Paul Signac (1890), Portrait of M. Félix Fénéon (1861-1944)
[After the crushing of the Paris Commune, 1871] Between 25 thousand and 35 thousand men, women, and children were summarily executed, their bodies burned in piles or tossed into mass graves. There were more executions that week than in the three-year Reign of Terror during the French revolution, (JUHalperin, Félix Fénéon, p 26)
The judge: ‘You were seen talking to anarchists behind a lamppost.’
Fénéon: Can you tell me, your honor, where behind a lamppost?’ — (SFigura, ICahn, PPeltier, “The Anarchist & the Avante Garde,” MOMA, Fénéon, 21
“Drawing near the abbey”, Catherine’s “impatience” “returned in full force:” “and every bend in the road was expected with solemn awe to afford a glimpse of its massy walls of grey stone, rising amidst a grove of ancient oaks, with the last beams of the sun playing in beautiful splendour on its high Gothic windows” … [but the next morning] [Catherine] was struck, however, beyond her expectation, by the grandeur of the abbey, as she saw it for the first time from the lawn. The whole building enclosed a large court; and two sides of the quadrangle, rich in Gothic ornaments, stood forward for admiration. The remainder was shut off by knolls of old trees, or luxuriant plantations, and the steep woody hills rising behind, to give it shelter, were beautiful even in the leafless month of March. Catherine had seen nothing to compare with it …” (NA, II:5 [20], 152; II:7 [22], 168)

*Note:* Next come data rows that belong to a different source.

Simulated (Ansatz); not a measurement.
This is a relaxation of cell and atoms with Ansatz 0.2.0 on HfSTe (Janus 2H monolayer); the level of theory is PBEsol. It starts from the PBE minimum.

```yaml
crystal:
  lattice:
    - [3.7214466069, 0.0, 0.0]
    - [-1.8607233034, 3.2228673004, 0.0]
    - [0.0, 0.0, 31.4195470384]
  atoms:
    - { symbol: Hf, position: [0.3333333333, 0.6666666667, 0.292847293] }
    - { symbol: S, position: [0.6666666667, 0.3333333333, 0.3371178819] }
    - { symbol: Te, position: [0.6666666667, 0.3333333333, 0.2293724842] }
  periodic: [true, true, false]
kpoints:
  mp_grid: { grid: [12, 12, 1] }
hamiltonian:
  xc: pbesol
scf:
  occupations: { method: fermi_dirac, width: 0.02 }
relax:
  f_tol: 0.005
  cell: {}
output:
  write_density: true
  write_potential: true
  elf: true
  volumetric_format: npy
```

Catherine (Felicity Jones) and Henry (J. J. Feilds) coming up to the abbey (2009 NA, scripted Andrew Davies)
Friends and readers,
It’s not often I come across an article in the New Yorker where I feel I know something the writer of the article does not seem to know — and I may have in Peter Schjeldahl’s “Out of the Dark,” a review of two presently languishing exhibits at the Museum of Modern Art, one on the “premier photographyer of the human drama of the Great Depression,” that is to say, Dorothy Lange, and the other on a “shadowy French aesthete and political anarchist (bomb thrower, in his later years a communist), “sometime art critic, dealer, collector, journalist, editor,” Félix Fénéon. More likely he just thought it supremely unimportant that Fénéon in my view (and that of others) wrote the best translation of a novel by Jane Austen into French to date.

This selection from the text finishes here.